Nuestra Cocina's Slabtown Food Cart Is Serving Very Fine Street Tacos

Frogtown Tacos is a gift to Northwest Portland.

I know I'm not the only one who feels taunted by the food cart in front of Taqueria Nueve just south of Southeast Stark Street. After a long-delayed opening, it serves lunch only in unreliable fits and starts—a brisket-taco dream constantly deferred.

Well, we've got a new sidecart now.

Nuestra Cocina—the decade-old Division Street Mexican restaurant that's likely still the city's finest—is running a terrific taco cart in Slabtown called Frogtown Tacos, named after the tiny L.A. neighborhood. It's been open for five months, half as long as T9 has been promising al pastor.

As a business plan, the Frogtown cart is Nueve's opposite. Conceived as a temporary pop-up to benefit a family member in legal trouble, it instead operates with heartening consistency. It's open every weekday for lunch, with a steady line of construction workers and firemen alongside fashionable graphic designers and pale-faced engineers wounded by each blush of sun.

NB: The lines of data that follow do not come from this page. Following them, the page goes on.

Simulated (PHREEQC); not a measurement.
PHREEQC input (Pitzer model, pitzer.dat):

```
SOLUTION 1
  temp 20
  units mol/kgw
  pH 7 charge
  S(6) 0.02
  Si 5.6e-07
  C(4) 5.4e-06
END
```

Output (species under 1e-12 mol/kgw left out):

Frogtown Tacos (Henry Cromett)

Cocina co-owners Benjamin Gonzales and Shannon Dooley-Gonzales have a friend with a house there, it turns out, and so the cart operates under the second-story deck, serving up street tacos for the same $3 as the very cheapest ones at gringo favorite Por Que No. Except these tacos are heaped generously with lovely meat and garnish on fresh, handmade tortillas; two handily satisfy a light appetite, and three will stuff you.

And they're goddamn gold.

Among the six-deep menu, my favorite is the lovely Yucatecan-style cochinita pibil, its rich and smoky pulled pork brightened with beautifully acidic habanero-lime salsa and just-crisp pickled onion.

Frogtown Tacos (Henry Cromett)

But the vegan nopales taco is equally savory and acidic, umamified with mushroom under a salsa made with roasted tomato and serrano. That same tomato-rich ranchera spices up the carne asada taco. The pollo pibil and chorizo verde come with a piquant chile de arbol that stabs the tongue with lancing heat, then massages it with warm depth.

Only the pork adobada cecina—diced thin, and too thin on flavor—was a disappointment.

As a bonus, the cart is located across the street from the Altitude Mt. Hood Meadows store, which has a still-secret bar with two taps—most recently Barley Brown's Pallet Jack and Pfriem IPA for $5 apiece. It's a guilt-free spot for a cheeky lunchtime pint, and they don't mind if you bring your tacos.